Answer
a. $V(\frac{2}{\pi})=\frac{\pi^2}{2}-4$
b. $V(0)=\frac{\pi^2}{2}$
c. See graph and explanations.
Work Step by Step
a. Step 1. Using the figure given in the Exercise, with disk approximation, we have
$dV=\pi (\Delta y)^2\ dx=\pi (sin(x)-c)^2\ dx=\pi (sin^2x-2c\ sin(x)+c^2)dx=\pi (\frac{1-cos(2x)}{2}-2c\ sin(x)+c^2)dx=\pi (c^2+\frac{1}{2}-\frac{1}{2}cos(2x)-2c\ sin(x))dx$.
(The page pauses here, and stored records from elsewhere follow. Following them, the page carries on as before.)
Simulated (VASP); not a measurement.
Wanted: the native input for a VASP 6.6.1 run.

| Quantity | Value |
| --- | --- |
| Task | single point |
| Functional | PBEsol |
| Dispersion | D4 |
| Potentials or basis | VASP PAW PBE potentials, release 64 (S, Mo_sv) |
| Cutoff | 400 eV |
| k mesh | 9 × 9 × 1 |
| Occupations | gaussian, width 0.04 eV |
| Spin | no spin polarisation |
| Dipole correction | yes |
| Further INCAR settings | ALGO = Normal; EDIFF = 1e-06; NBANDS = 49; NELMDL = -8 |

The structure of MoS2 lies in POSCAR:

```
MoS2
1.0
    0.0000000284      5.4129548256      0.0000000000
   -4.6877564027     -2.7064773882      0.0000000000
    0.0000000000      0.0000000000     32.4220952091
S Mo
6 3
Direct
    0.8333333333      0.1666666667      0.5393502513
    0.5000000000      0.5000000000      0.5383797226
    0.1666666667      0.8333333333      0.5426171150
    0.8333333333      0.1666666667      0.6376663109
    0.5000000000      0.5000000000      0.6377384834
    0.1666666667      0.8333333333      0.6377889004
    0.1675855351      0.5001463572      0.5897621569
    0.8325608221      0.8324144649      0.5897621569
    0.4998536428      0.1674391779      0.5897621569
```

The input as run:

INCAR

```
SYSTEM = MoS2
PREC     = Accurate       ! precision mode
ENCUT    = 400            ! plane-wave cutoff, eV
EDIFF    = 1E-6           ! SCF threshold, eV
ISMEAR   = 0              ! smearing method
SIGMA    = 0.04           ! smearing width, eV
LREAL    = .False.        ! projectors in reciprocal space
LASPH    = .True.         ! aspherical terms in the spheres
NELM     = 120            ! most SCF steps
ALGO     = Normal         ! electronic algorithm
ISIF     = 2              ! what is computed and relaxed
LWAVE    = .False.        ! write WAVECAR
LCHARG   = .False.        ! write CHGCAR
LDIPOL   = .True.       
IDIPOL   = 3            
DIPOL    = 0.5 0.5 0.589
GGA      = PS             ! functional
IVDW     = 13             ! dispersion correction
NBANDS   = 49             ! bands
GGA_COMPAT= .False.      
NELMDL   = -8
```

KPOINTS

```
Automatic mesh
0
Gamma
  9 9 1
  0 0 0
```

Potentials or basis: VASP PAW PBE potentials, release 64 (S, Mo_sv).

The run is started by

Step 2. Thus the volume can be found as
$V=\int_0^{\pi}\pi (c^2+\frac{1}{2}-\frac{1}{2}cos(2x)-2c\ sin(x))dx= \pi((c^2+\frac{1}{2})x-\frac{1}{4}sin(2x)+2c\ cos(x))|_0^{\pi}=\pi[((c^2+\frac{1}{2})(\pi)-\frac{1}{4}sin(2\pi)+2c\ cos(\pi))-((c^2+\frac{1}{2})(0)-\frac{1}{4}sin(0)+2c\ cos(0))]=\pi(c^2\pi+\frac{\pi}{2}-4c)$
Step 3. Letting $V'=0$, we have $2\pi c-4=0$ and $c=\frac{2}{\pi}$. Calculating the volume at all critical values $c=0, \frac{2}{\pi}, 1$, we have
$V(0)=\frac{\pi^2}{2}\approx4.9, V(\frac{2}{\pi})=\frac{\pi^2}{2}-4\approx0.9, V(1)=\frac{3\pi^2}{2}-4\pi\approx2.2$. Thus the minimum volume is
$V(\frac{2}{\pi})=\frac{\pi^2}{2}-4\approx0.9$
b. Based on the above results, the maximum volume is
$V(0)=\frac{\pi^2}{2}\approx4.9$
c. See graph, where the red curve is for $c\in[0,1]$ and the blue curve (shifted a little to see both curves) is for large range of $c$ values. It can be seen that $c=\frac{2}{\pi}$ gives the absolute minimum volume. This is because when $c$ moves away from the original region, the sine function will be revolving around a further away axis and generating a large volume.